ETL Overview
-------------

Data flow diagram
=================

The overall ETL process is illustrated below. Broadly, a spreadsheet or CSV file is read from Google
Drive (or local drive) as a :class:`pandas.DataFrame` and pushed through a series of pipelines to produce
a `shipments.csv` file which:

* is transformed and loaded into the Analytics DB;
* is written to local cache or Analytics (DEV) S3.

.. graphviz::

   digraph G {

    graph [fontsize=10 fontname="Verdana" compound=true];
    node [shape=record fontsize=10 fontname="Verdana" margin=0.3];

    data[label="External Shipper Data\n(spreadsheet(s) on Google Drive \n OR local CSV/Excel file)" shape=box, color=black];
    db[label="Analytics DB\n(via Analytics Service API)" shape=box, color=black];
    s3[label="Analytics S3 / Local cache\n(via Prefect)" shape=box, color=black];

    data -> read;
    load -> db;
    output -> s3;

    subgraph cluster_A {
        subgraph cluster_B {
            read -> map;
            graph[style=filled bgcolor=lightgray label="for each\nexternal dataset" fontsize="10pt" margin=20];
        }

        map -> concat;
        concat -> filter;
        filter -> validate;
        validate -> geocode;
        geocode -> pcmiler;
        pcmiler -> fuel;
        fuel -> flag;
        flag -> cluster;
        cluster -> uuid;
        uuid -> output;
        output -> load;
        graph[style=dotted];
        label="leaf_engine.etl";
        }
    }

|

Pipeline functions
==================

Shipper data is pushed through the functions below, in sequence. Most functions take as input a
:class:`pandas.DataFrame` (each row representing a shipment record) and return the same
:class:`pandas.DataFrame` with additional columns.

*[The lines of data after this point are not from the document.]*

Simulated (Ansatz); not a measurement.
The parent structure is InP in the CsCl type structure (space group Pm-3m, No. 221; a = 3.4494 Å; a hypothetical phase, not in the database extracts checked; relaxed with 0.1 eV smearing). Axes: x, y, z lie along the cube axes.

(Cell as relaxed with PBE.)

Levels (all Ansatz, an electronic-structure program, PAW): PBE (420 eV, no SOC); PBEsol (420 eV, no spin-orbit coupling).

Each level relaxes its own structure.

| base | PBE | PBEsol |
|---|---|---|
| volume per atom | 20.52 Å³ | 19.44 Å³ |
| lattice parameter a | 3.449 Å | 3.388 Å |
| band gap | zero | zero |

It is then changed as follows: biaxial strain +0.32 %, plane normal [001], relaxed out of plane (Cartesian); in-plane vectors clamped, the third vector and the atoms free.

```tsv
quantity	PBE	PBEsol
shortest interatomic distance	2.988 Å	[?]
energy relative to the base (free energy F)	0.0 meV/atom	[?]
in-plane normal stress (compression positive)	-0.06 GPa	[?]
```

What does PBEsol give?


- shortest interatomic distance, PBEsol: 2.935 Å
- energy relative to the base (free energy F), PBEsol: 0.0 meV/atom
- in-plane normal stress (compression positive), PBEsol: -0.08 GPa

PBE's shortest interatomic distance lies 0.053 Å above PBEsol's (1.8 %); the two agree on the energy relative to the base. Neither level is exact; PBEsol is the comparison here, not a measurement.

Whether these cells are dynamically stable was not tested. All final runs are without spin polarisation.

#. :func:`leaf_engine.read_dataset`

    Reads shipper data as specified in run parameters with one the following functions (depending on file type):

    * :func:`leaf_engine.io.read_drive`
    * :func:`leaf_engine.io.read_csv`
    * :func:`leaf_engine.io.read_excel`

#. :func:`leaf_engine.map_pipeline`

    Maps shipper data to Leaf internal schema using the mapping file specified in run parameters.
    Mapping files include custom code for (and push data through) the following functions:

    * :code:`_map_shipment_id`
    * :code:`_map_shipment_id`
    * :code:`_map_period`
    * :code:`_map_origin_details`
    * :code:`_map_destination_details`
    * :code:`_map_equipment_type`
    * :code:`_map_equipment_class`
    * :code:`_map_mode`
    * :code:`_map_hazardous`
    * :code:`_map_protection`
    * :code:`_map_weight`
    * :code:`_map_stops`
    * :code:`_map_shipments`
    * :code:`_map_scac`
    * :code:`_map_move_type`
    * :code:`_map_load_type`
    * :code:`_map_exclude_shipment`
    * :code:`_map_company_miles`
    * :code:`_map_company_transit_time`
    * :code:`_map_carrier_name`
    * :code:`_map_carrier_type`
    * :code:`_map_delayed`
    * :code:`_map_spends`
    * :code:`_drop_duplicates`
    * :func:`leaf_engine.etl.map._normalize_address_details` -  Address normalization is applied as a last step in the map pipeline and is not custom to shipper.

#. :func:`leaf_engine.concat_pipeline`

    Concatenates mapped datasets (if multiple datasets are used) and applies post-concatenation deduplication logic.

#. :func:`leaf_engine.filter_pipeline`

    Filters data using run parameters:

    * :func:`leaf_engine.etl.filter.filter_date`
    * :func:`leaf_engine.etl.filter.filter_multi_stop`
    * :func:`leaf_engine.etl.filter.filter_mode`
    * :func:`leaf_engine.etl.filter.filter_states`
    * :func:`leaf_engine.etl.filter.filter_countries`

#. :func:`leaf_engine.etl.validate.validate_pipeline`

    Applies :code:`pandera` validation. See :mod:`leaf_engine.domain.columns` for column-specific checks.

#. :func:`leaf_engine.geocode_pipeline`

    Geocodes origin and destination details (city, country, state, zip).
    See :func:`leaf_engine.etl.geocode.geocode._geocode_location` for details.

#. :func:`leaf_engine.pcmiler_pipeline`

    Makes PCMiler calls to determine distance (in miles and hours) and path geometry
    between origin and destination.

#. :func:`leaf_engine.fuel_pipeline`

    Calculates fuel-specific columns: :class:`leaf_engine.domain.columns.LeafSpendColumn`.

#. :func:`leaf_engine.flag_pipeline`

    Flags anomalous weight and spend rows.

#. :func:`leaf_engine.cluster_pipeline`

    Applies clustering logic. See :class:`leaf_engine.etl.cluster.dbscan_kmeans.DBSCAN_KMeans` for
    algorithm, :mod:`leaf_engine.etl.cluster.cluster_schema` for cluster schema.

#. :func:`leaf_engine.uuid_pipeline`

    Sets UUIDs for point locations, point-to-point (PTP) lanes, power lanes, and shipments.

#. :func:`leaf_engine.etl.output.output_pipeline`

    Reorders columns and logs summary stats about data. The output of this pipeline
    is written to :code:`shipments.csv` either locally or on S3 (via Prefect).

#. :func:`leaf_engine.etl.load.load_pipeline`

    Applies transformations from  :mod:`leaf_engine.etl.transform` on shipment data and
    makes Analytics Service API calls through :class:`leaf_engine.io.api.caller.LeafAPICaller`
    to load shipment data into the Analytics DB.